David Hoskinson, a photographer who has been covering Olympic events for 20 years, has firm opinions on why women's beach volleyball is so popular with corporate sponsors. "You know this, you're a bright girl," he sniffs at me. "It's a three-letter word. It's not complicated. Sex sells."

Horse Guards Parade is crowded with families in expensive leisurewear and corporate guests in branded lanyards waiting for the beach volleyball. It's not a traditional British sport. However, of the Olympic events for which government officials and sponsors have been permitted to block-book tickets, women's beach volleyball is among the most popular – the Government bought 410 tickets at a cost of £26,000, compared with only 256 athletics tickets. The sport, largely known for the tiny costumes of its female competitors, is also a hit with sponsors such as Visa and Coca-Cola.

One of those I meet outside, Andrew Monk, 42, works for Coca-Cola. "I'm bringing a customer as part of our contact strategy, because we both wanted to come," he says. "That's how our businesses talk to each other – Coke as a corporate sponsor has had [these tickets] for years."

Since it became an official Olympic sport in 1996, beach volleyball has, perhaps unfairly, been known more for the skimpiness of its costumes than the intricacies of its gameplay.

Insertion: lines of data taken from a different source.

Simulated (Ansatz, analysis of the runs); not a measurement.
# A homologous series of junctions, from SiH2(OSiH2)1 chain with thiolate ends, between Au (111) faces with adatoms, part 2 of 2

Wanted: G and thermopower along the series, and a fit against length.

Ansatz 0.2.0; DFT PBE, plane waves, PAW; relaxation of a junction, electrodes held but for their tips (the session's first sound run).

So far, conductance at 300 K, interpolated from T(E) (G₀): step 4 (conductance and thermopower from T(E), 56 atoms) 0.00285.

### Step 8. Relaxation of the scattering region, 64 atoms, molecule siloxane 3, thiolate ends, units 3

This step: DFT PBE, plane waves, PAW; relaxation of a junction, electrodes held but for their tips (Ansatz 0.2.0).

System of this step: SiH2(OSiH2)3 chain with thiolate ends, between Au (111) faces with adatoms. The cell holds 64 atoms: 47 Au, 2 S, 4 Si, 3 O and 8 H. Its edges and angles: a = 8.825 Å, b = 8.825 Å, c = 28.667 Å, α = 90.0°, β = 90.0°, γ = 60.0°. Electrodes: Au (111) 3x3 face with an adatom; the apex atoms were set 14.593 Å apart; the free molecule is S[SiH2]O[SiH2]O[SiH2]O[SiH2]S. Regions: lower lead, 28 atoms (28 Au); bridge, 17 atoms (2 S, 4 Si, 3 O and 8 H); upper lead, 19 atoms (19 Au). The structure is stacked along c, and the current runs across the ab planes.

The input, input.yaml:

Yes, costume size is expressly specified in the rules – this year, for the first time, athletes are permitted to wear shorts rather than bikini panties, to a maximum length of 3cm above the knee – but professional beach volleyball is a serious and gruelling game, and playing it at an international level involves years of dedicated training. From the way beach volleyball is discussed you'd think that players were selected by submitting their bust-to-waist ratio and a statement of their willingness to bend over and show their buttocks to world leaders. This sort of assumption does a great disservice to the players.

Except, perhaps, to Misty May-Treanor, the American team member who in 2008 invited spectator and then-President George W Bush to smack her on the bottom with the words "Mr President, want to?"

A few spectators are extremely clear on why they came to this event. "What do you mean why?" says Chris Higgins. "Because of the women!" He and his friend Andy Naisbitt are both wearing T-shirts bearing the legend "Women's Beach Volleyball Coach", although in fact Andy admits that he didn't know the rules at the start of the game.

"It was one of the best mornings of my life," says Andy. The best bit? "Probably the girls dancing." The actual competitors are not in fact required to wiggle around with beach balls in their bikinis, so separate teams of dancers and singers have been employed for half-time, an unusual practice for Olympic matches, but then, as another spectator, Damien Walter, comments: "I'm not sure how much of a professional volleyball-supporting crowd it was there."